13 Feb 2011



The house is thick with the smell of a Full English: sausage, bacon, mushrooms. tomatoes and -chips by special request. Once every three weeks g’son stays overnight when he’s visiting his father. This started because his poor mother found it difficult to deal with the grumps before and after the visit and it worked better to have him leave from my house. Happily he doesn’t get the grumps with me. Mothers always bear the brunt of the troubled emotions - I remember! Things are better now but there is always some tension in him, though his visits have been pared down by Saturday morning school and the grumps have faded a little as he gets better at dealing with his father’s probing questions and bitterness. Still, he needs building up for the experience.

He also needs, more cheerfully, building up for the front line in the scrum. As above, second from the left next to the green gumguard, and invisible in the front line of pre-scrumdown. He is, we are told, a useful rugby player, has won his full colours and when the star player dislocated a shoulder and broke a collar bone he was promoted to prop forward (I think) in which place he gets the full force of the collapse if there is one, so his mother has checked the insurance. The bruises he comes home with are appalling but he tells the tale of each one with relish. Apart from the real and present danger we have much to thank rugby for. It’s been instrumental in a breakthrough at school. He now has respect from the girls (some of them, probably not the academics) as a jock and glory in the eyes of the ankle-biters. The team are going On Tour before the end of term; also a good thing as he gets used to being away from home. I don’t think they are playing the All Blacks.

Now I have time to review my week. It’s been a long one. Daughter went to London to do one of the stages of her cranial osteopathy trainings and happily was able to stay with her sister. She came back tired and , having had time to see her life from a distance for a few days, reluctant to take up the reins of four jobs, in variable order depending on the times: osteopathy, the shop, her son, and her partner who still has terrible back pain (waiting for a scan, probably facing another operation) and depression. I don’t know how she does it and am full of admiration. She is like her father, able to put her head down and get on with things, determined and very, very able They are both Aries. Don’t know if that explains anything.

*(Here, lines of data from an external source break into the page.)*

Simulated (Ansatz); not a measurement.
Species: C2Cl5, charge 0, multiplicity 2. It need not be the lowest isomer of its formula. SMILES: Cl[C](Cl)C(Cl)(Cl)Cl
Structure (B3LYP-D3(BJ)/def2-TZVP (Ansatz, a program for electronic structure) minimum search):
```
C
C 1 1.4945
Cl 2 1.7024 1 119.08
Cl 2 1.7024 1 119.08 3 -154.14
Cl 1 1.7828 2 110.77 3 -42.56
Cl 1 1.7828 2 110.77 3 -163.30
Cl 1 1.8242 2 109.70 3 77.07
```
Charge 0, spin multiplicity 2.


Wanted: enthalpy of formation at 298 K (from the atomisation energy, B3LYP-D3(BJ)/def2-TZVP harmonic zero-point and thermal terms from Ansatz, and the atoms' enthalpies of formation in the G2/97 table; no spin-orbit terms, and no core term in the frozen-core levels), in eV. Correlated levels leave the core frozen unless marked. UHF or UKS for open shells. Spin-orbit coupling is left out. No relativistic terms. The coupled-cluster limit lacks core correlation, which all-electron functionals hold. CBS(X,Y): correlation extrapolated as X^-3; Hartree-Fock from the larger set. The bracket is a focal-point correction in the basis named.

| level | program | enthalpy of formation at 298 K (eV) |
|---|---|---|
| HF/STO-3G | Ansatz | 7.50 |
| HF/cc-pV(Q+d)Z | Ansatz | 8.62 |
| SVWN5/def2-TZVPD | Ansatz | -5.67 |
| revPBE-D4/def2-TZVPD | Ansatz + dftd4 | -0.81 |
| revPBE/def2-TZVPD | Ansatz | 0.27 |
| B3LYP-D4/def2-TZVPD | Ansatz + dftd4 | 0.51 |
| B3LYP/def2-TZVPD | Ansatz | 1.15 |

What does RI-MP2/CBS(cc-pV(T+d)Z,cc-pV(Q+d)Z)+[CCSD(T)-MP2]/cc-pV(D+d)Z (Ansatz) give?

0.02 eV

All three of the offspring are working really hard and it does rather put me to shame. Still, I take heart in having got a few things right. Not sure what...

On a personal level not much to report. I bought two nice stone rubbings of Pictish carvings, an eagle and a deer. The chap uses beeswax crayons on cotton for the rubbing and then prints the results again onto cotton. They are a reasonable price but when I went to ask about getting them framed found I would have to spend rather more on one frame than I paid for both rubbings so I’m a bit stumped. Good ready-made frames aren’t easy to get up here and they are an awkward shape - square. Didn’t see anything helpful in Tesco!

I do most of my shopping on line or from catalogues these days. We don’t have much choice of clothing for instance. Daughter came back with ecstatic reports of a girly afternoon spent with her sister trying on dresses in Chiswick. She scored two little numbers from the sales, £20 each and looking amazing. One skimpy bit of nothing I never would have been able to wear but she takes after her father’s mother there too - that flat-chested lady must have looked very good in flapper styles in her day.

Reading has been taking a back burner but I’ve been enjoying re-reading Reginald Hill, especially ‘Arms and the Woman’ which book I read parts of the first time through, wanting to follow the main story. Now I have been back to read Ellie Pascoe’s ‘Comfort Blanket’ which might have been, at a guess an enjoyable exercise for RH as well as Ellie. I like his style and I like that he obviously enjoys himself when he writes, enjoys using his erudition, putting lots of quotes into the mouths of his characters, (never gratuitously) using the characters to toy with themes that interest or amuse him, experimenting with form. He’s always surprising. Long may his ink last.

Which was my ultimate frustration this week. Buying ink for an Epsom printer. I did get Tescos versions in the end but they are still pricey. The real ones - well I might as well have bought a new printer. I just hope the damn thing works now and I can get on with my project.

Update: It printed out 120 pages without hesitation, repetion or whatever the third thing is they have to avoid on 'Just a Minute.' Result!